Posted by Ed 9 mths ago 
Filipino Photographer Terence Ver Angsioco spends 66 days on Coron Island to meet the tribe who own an ocean.

‘We forgot the serving spoon.’

Wielding a machete isn’t the response I expect from Chef Hilven, but he’s a solutions kind of guy. To the crackled blare of Bob Marley’s Give Me Love, he aggressively starts hacking away at a tube of bamboo. Splinters slice into the sand like drunk arrows, but Hilven’s cavalier cool suggests this is how he always sources his cutlery.

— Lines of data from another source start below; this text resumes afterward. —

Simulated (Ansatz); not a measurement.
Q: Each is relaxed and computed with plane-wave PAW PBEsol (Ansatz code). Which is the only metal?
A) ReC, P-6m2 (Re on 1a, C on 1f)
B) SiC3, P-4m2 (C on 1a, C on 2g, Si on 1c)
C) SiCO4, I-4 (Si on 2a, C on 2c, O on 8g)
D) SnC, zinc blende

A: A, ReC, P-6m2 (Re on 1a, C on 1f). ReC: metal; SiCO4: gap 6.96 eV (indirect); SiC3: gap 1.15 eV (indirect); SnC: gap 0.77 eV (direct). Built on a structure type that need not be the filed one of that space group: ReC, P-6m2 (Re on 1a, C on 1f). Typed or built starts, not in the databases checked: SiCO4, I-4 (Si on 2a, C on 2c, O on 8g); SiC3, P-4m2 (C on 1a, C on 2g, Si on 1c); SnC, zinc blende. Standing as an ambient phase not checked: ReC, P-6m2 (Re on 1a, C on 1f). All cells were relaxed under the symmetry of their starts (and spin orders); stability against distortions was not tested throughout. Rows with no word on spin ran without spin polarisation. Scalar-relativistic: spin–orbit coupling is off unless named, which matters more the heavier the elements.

He’s well aware that his heroism is being caught on camera, but I’m happy to film and swoon. My new bro makes something out of nothing daily. He cuts problems down to size. Finds wealth in weird places. Today’s win is the abandoned cove he’s brought us to – the set for our latest episode of Island Cooking.
The sand strip is guarded by sheer limestone cliffs that lean over us like policemen. Clutches of forest sprout from the rock, suspended in mid-air, peering with green jealousy at the ocean below. These open waters braid inlets through Coron Island’s cliffs, widening into lagoons inland – teal lakes considered sacred by the Tagbanua people. They’re also wrapped in tribal stories, and their exact locations are kept secret from outsiders. It’s a hell of a back yard for Hilven.